And that’s a depressing and sobering thought. Every year that passes by, justly or unjustly warrants a thought of “another year gone. Another year that I’m single.” Let me tell you, it’s not a good feeling, especially when it’s something that you’ve experienced before. How long do you have to keep going through the motions? How long do you have to keep telling yourself, “oh well. Onto the next one” before you find the next one, or find “the one?” That’s what I’d like to know. A lot of people believe that there is someone out there for everyone. But my question, is when will I meet her? I’ve been ready. Please girl, any girl, come into my life. I can’t last much longer without human touch.
I think about how much people will miss me when I’m gone. I think about who would even care. And the thing is I know that people care. But does it really matter when there isn’t a love you can call your own? I’ve been hurt in the past, but I’m ready to come back. I’ve been ready to take the next step, but with who?
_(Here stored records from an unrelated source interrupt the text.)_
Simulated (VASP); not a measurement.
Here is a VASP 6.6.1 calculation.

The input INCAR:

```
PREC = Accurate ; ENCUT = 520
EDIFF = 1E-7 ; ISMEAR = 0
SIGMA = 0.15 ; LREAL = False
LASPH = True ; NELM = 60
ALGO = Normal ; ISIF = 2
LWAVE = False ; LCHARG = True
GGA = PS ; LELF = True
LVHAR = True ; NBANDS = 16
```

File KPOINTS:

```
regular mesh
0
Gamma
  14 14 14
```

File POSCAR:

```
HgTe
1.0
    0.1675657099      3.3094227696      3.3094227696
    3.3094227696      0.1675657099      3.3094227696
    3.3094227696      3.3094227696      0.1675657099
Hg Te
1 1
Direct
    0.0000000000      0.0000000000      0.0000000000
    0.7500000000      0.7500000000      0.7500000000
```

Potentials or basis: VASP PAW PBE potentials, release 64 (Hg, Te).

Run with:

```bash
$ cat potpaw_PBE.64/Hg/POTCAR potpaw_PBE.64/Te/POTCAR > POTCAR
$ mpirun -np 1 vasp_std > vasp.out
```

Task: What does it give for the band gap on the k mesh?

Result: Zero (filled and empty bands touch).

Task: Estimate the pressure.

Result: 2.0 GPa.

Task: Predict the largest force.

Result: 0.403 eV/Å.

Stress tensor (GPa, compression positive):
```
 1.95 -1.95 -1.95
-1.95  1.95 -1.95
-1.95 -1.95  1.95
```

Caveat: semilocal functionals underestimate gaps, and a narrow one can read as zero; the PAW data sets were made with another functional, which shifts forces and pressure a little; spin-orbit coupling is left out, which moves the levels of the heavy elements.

Negativity breeds negativity. So now it’s time to cut the poison out of my life. Stop letting the negative thoughts fester. I need to keep positive and keep faking it until I make it. I’ve gotta motivate myself to strive for better, cause if I don’t I’ll get stuck in a wheel of mediocrity, and that is definitely no way to live. I’ve gotta get myself out of my situation, or I’ll end up drowning in a sea of regret and never reach my potential.
I can be a great worker, a great lover, a great friend. But only if I keep pushing myself when the going seems tough. I need to find my own way cause no one will support me if I don’t support myself. One day, I’ll win. One day.